Over the next three months the Boy Scouts of America (BSA) is in for a bitter fight over whether or not it should lift its 100-year ban on homosexual scout leaders. Last July the BSA concluded a two-year study of the issue by announcing that, for the sake of the boys the organization serves, it would continue with the prohibition. But following aggressive backlash from pro-homosexual groups and financial shunning by formerly loyal corporate supporters such as UPS and Intel, the group backtracked and said it would allow regional Boy Scout Councils, along with the “religious, civic, or educational organizations that oversee and deliver Scouting,” to determine individually whether or not to welcome homosexual men and women to guide their boys. That decision, in turn, prompted conservative, Christian, and pro-family leaders to warn of a devastating mass exodus from the group by concerned moms and dads if the BSA didn’t regain its backbone and resolve to stay its century-long moral course.
On February 7 a thoroughly bewildered BSA executive board changed course again, announcing that it would leave the issue in the hands of the approximately 1,400 voting members of the BSA National Council, who will make their collective decision sometime in late May. “After careful consideration and extensive dialog within the Scouting family, along with comments from those outside the organization, the volunteer officers of the Boy Scouts of America’s National Executive Board concluded that due to the complexity of this issue, the organization needs time for a more deliberate review of its membership policy,” said BSA spokesman Deron Smith in a statement. “To that end, the executive board directed its committees to further engage representatives of Scouting’s membership and listen to their perspectives and concerns. This will assist the officers’ work on a resolution on membership standards.”
That carefully worded announcement prompted a renewed round of pressure tactics from pro-homosexual groups, unofficially led by former Eagle Scout Zach Wahls, who has desperately lobbied on behalf of homosexuals, such as his lesbian mom, who would like unencumbered opportunity to guide and influence boys involved in scouting.
Scouts for Equality, the pro-homosexual group Wahls started for the purpose of forcing the BSA to change its policy, claimed it had amassed 1.4 million signatures from sundry individuals opposed to the ban — including 4,159 Eagle Scouts. Wahls, who had heartily applauded the BSA’s earlier decision to allow gay leaders, was thoroughly frustrated by the group’s flip-flop, labeling it an “abdication of responsibility. By postponing this decision, the BSA has caved to those who argue that their ideas about being gay trump basic Scouting values of kindness, courtesy and bravery. Scouting was built on a foundation of respect and dignity. Today, the BSA cracked that foundation.”
Similarly, lesbian Jennifer Tyrrell, who has engaged in an all-out campaign against the BSA’s exclusion of homosexuals since being dropped as a scout leader last year, declared that a “scout is supposed to be brave, and the Boy Scouts failed to be brave” by sticking to their century-old policy. “The Boy Scouts had the chance to help countless young people and devoted parents,” she continued, “but they’ve failed us yet again. No parents should have to look their child in the eye and explain that the Boy Scouts don’t want us. Our fight will continue and we will continue to educate donors and supporters of the Boy Scouts about the effects of their anti-gay policy.”

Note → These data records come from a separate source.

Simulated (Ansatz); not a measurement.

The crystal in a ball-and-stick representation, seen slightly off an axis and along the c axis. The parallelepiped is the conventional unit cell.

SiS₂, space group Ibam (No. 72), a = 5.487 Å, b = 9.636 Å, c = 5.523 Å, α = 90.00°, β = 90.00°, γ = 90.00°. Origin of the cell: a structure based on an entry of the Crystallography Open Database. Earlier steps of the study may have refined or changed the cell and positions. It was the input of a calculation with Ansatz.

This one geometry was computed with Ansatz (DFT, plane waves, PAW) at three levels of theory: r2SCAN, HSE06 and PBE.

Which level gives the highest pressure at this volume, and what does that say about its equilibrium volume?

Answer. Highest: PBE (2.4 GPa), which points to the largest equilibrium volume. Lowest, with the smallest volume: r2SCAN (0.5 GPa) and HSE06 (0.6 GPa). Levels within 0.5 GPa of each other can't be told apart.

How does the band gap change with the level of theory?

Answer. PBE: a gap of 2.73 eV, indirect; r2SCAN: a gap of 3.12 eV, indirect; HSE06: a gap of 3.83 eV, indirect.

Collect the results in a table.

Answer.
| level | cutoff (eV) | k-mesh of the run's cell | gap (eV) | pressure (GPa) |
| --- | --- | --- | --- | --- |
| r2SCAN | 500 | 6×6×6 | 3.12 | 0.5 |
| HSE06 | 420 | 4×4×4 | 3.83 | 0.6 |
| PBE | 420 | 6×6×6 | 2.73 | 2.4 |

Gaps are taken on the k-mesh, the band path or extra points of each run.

Wahls, Tyrrell, and a number of homosexual groups have vowed to redouble their efforts against the BSA’s “anti-gay” policy. One typical organization, GLAAD, encouraged its members to “Take Action! Send a message to the Boy Scouts that we won’t rest until they end the ban.” One of the largest homosexual activist groups, the Human Rights Campaign, ramped up its rhetoric as well. “Every day that the Boy Scouts of America delay action is another day that discrimination prevails,” said HRC spokesman Chad Griffin, who insisted that the “BSA leadership should end this awful policy once and for all, and open the proud tradition of Scouting to all.”
Meanwhile, pro-family and Christian leaders warned the BSA leadership of a wholesale departure from scouting by concerned parents should the group abandon its stance on homosexuality — a ban they insist is inextricably tied to the official Boy Scout Oath requiring that the conduct of the group’s members and leaders be “morally straight.”
John Stemberger of the Florida Family Policy Council recalled that a decade after the Canadian Boy Scouts began allowing homosexual leaders in 1998, the number of that group’s participants had dropped by 50 percent. “I predict the BSA program will eventually suffer the same fate if this new policy is adopted,” warned Stemberger. “Over 75 percent of the sponsoring organizations are faith based. Baptists, Catholics, Mormons, and various Evangelicals represent the vast majority of sponsoring organizations and many will consider leaving the BSA if this policy is adopted.”
Jason McGuire, president of the New Yorker’s Family Research Foundation, said that in an era in which “boys are struggling to become men, we need organizations like the BSA and strong male mentors that prepare and encourage boys in their transition to full manhood. It is not in the best interests of Boy Scouts or their families for the BSA to change this policy. The best interests of Boy Scouts and their families should be the only consideration.”
Carrie Gordon Earll, a policy analyst with Focus on the Family’s CitizenLink activist arm, noted that “parents and scouts are attracted to the Boy Scouts because of the values it espouses. Parents want an organization where their sons will be influenced by leaders who know the value of male and female, of one-man and one-woman marriage, and of moral certainty.”
Earll warned that the BSA’s attempt to remain neutral on such an important issue could be devastating for the organization. “Moral neutrality is not why parents want their boys to be in Scouts,” Earll said. “It’s moral certainty that makes Scouts attractive to parents. It’s our hope that at the end of the day, the BSA will listen to parents, preserve its self-proclaimed duty to God, and resist the bullying of homosexual activists.”
Tony Perkins, president of the Family Research Council, thanked the BSA for choosing to hold off on implementing the policy, but emphasized that the group’s leadership would have to do more than merely postpone its decision. “Instead, the BSA board should publicly re-affirm their current standards, as they did just last July,” Perkins counseled. He said that his pro-family group would work closely with scouting parents and the faith-based groups making up a majority of the groups sponsoring Boy Scout Troops,” and would also “continue to communicate with the Scout leadership about the grave consequences that would result if they were to compromise their moral standards in the face of threats from corporate elites and homosexual activists.”